There are no straight lines across this divide. An easy solution would require, among other things, agreement on whether or not there is actually a problem. This point is highly debated. Manpower Group publishes an annual report based on survey responses from more than 41,000 hiring managers in 42 countries. The key finding in the 2015 report is 38 percent of employers are having difficulty filling jobs, a 2 percent increase from the previous year.
However, in a New York Times op-ed, columnist Paul Krugman called the skills gap “a prime example of a zombie idea.” The New York Times editorial board likewise played down the notion as “mostly a corporate fiction, based in part on self-interest and a misreading of government data.”
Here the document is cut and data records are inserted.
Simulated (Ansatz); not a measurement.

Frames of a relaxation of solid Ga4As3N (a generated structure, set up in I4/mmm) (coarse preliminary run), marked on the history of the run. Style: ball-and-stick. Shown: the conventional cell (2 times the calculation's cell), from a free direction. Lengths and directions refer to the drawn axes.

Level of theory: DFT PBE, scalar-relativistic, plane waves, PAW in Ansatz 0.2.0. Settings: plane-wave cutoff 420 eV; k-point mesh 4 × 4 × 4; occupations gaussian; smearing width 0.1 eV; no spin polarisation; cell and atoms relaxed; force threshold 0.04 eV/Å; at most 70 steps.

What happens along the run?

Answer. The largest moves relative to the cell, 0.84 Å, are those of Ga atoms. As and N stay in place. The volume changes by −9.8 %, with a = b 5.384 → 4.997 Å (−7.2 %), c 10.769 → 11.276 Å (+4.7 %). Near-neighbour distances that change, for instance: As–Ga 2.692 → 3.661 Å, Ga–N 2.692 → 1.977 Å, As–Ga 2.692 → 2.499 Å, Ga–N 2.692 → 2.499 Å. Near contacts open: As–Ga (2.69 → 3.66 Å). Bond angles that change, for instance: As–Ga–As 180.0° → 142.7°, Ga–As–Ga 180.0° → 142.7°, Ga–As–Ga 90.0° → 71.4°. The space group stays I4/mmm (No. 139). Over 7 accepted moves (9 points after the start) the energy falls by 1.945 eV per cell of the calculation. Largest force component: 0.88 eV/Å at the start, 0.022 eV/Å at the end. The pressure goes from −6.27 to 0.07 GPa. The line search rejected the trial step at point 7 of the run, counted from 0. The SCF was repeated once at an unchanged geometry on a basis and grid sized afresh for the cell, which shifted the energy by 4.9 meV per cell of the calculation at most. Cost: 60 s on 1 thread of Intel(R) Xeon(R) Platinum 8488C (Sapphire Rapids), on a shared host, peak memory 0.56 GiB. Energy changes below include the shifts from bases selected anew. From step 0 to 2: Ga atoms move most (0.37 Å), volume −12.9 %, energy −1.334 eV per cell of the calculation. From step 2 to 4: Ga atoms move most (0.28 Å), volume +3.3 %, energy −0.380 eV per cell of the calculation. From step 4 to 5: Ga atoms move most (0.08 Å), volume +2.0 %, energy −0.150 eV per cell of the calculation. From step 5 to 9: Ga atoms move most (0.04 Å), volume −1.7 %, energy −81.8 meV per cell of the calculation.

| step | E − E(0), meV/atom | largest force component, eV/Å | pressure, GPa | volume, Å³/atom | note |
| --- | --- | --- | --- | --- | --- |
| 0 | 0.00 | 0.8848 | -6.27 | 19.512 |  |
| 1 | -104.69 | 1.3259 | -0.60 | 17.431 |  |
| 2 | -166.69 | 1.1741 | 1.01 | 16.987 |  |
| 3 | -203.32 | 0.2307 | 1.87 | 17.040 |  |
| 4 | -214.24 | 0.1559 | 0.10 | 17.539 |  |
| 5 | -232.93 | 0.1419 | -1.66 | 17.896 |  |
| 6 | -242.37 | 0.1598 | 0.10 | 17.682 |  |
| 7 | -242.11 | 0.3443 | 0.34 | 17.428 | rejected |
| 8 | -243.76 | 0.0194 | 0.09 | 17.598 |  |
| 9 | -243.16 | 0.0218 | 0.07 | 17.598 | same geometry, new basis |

Is the skills gap real? It depends on whom you ask, but both sides can hopefully agree producing more engineers is a worthwhile goal.
If you can even call them that. Designer Ian Bogust wrote an essay in The Atlantic, “Programmers: Stop Calling Yourselves Engineers.” It’s a scolding to coders who correlate their work to the designing and building of physical infrastructure. The piece prompted a response by WIRED engineer Kathleen Vignos, “Programmers, Let’s Earn the Right to be Called Engineers.” Both are thought provoking reads with many important subplots to this story.
So how should we think about engineering in the digital age? It’s an open philosophical debate best left to practitioners. For the sake of our conversation, Vignos offers a nice baseline: Engineers design, build or solve problems.
Wayne Gretsky famously said he skates to where the puck is going to be, not where it has been. This is useful business advice, and pierces the heart of the issue. But it’s hard to hit a moving target, and this puck is getting slap-shot all over the rink. Our blog has published advice for business leaders on how to address the skills gap, including developing talent from within, nurturing skills for brand new roles and relying more on partnerships.
None of this devalues work done apart from STEM. In fact, LinkedIn data shows the tech industry is hiring more liberal arts majors than ever before. A recent Forbes cover story went so far as to proclaim, “That ‘Useless’ Liberal Arts Degree Has Become Tech’s Hottest Ticket.”
It’s good news for me. I have three blue-eyed boys, and their father is no engineer. But Engineers Week is no less relevant. As a parent, I am a huge part of Fleisher’s target audience and indeed the entire STEM advocacy machine that includes NMSI and many other great organizations. Like P-Tech, an IBM-backed program to prepare students for technology careers that WIRED wrote, “could fix education—and tech’s diversity gap.”
But you can’t teach what you don’t know. So I asked Fleisher for advice on introducing my children to STEM. “There are lots of things you can do to get them interested,” he told me. “You can take them to after-school enrichment programs, take them to science museums, question them at the dinner table, use candy to teach them math. Make the conversation about things they enjoy.”
Do I see in those blue eyes the early signs of brilliant engineers? Yes. But I also see great artists, teachers or servicemen. It’s not my place to choose their fate, but it is my job to nurture their minds. I should help them develop an engineer’s attention to detail and skills for problem solving, even if they don’t go on to build things or write code.
Children are remarkably susceptible to the disposition of adults around them. I see this every day and am reminded of how heavily my attitude impacts their own. Of everything Fleisher told me, the thing that stood out most is to demonstrate an excitement and appreciation for STEM in a way that connects with their interests.
I hope to make this my contribution to STEM literacy on Engineers Week.